On Oct 7, 2009, at 6:20 PM, Trond Myklebust wrote:
On Wed, 2009-10-07 at 18:02 -0400, Chuck Lever wrote:
The kernel sometimes makes RPC calls to services that aren't running.
Because the kernel's RPC client always assumes the hard retry
semantic
when reconnecting a connection-oriented RPC transport, the underlying
reconnect logic takes a long while to time out, even though the
remote
may have responded immediately with ECONNREFUSED.
In certain cases, like upcalls to our local rpcbind daemon, or for
NFS
mount requests, we'd like the kernel to fail immediately if the
remote
service isn't reachable, so that another transport can be tried or
the
pending request can be abandoned quickly.

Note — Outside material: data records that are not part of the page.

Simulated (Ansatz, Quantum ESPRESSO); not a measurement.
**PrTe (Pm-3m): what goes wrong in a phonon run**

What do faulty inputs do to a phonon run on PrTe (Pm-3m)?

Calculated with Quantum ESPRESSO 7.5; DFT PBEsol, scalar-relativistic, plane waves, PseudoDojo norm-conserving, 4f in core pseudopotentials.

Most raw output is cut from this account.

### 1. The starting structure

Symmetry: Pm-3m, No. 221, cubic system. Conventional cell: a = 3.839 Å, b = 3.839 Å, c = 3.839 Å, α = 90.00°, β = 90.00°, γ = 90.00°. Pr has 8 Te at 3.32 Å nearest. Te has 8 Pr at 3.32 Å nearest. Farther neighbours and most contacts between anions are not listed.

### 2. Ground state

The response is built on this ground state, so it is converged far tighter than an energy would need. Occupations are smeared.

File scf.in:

Introduce a per-request flag which controls how
call_transmit_status()
behaves when transmitting the request fails because the server cannot
be reached. The transport's connection re-establishment timeout is
also ignored for such requests.
We don't want soft connection semantics to apply to other errors, nor
when the RPC was successfully transmitted. The default case of the
switch statement in call_transmit_status() no longer falls through;
the fall through code is copied to the default case, and a "break;"
is
added.
Signed-off-by: Chuck Lever <chuck.lever@xxxxxxxxxx>
---
include/linux/sunrpc/sched.h | 2 ++
net/sunrpc/clnt.c | 7 +++++++
net/sunrpc/xprtsock.c | 2 +-
3 files changed, 10 insertions(+), 1 deletions(-)
diff --git a/include/linux/sunrpc/sched.h b/include/linux/sunrpc/
sched.h
index 4010977..1906782 100644
--- a/include/linux/sunrpc/sched.h
+++ b/include/linux/sunrpc/sched.h
@@ -130,12 +130,14 @@ struct rpc_task_setup {
#define RPC_TASK_DYNAMIC 0x0080 /* task was kmalloc'ed */
#define RPC_TASK_KILLED 0x0100 /* task was killed */
#define RPC_TASK_SOFT 0x0200 /* Use soft timeouts */
+#define RPC_TASK_SOFTCONN 0x0400 /* Fail if can't connect */
#define RPC_IS_ASYNC(t) ((t)->tk_flags & RPC_TASK_ASYNC)
#define RPC_IS_SWAPPER(t) ((t)->tk_flags & RPC_TASK_SWAPPER)
#define RPC_DO_ROOTOVERRIDE(t) ((t)->tk_flags & RPC_TASK_ROOTCREDS)
#define RPC_ASSASSINATED(t) ((t)->tk_flags & RPC_TASK_KILLED)
#define RPC_IS_SOFT(t) ((t)->tk_flags & RPC_TASK_SOFT)
+#define RPC_IS_SOFTCONN(t) ((t)->tk_flags & RPC_TASK_SOFTCONN)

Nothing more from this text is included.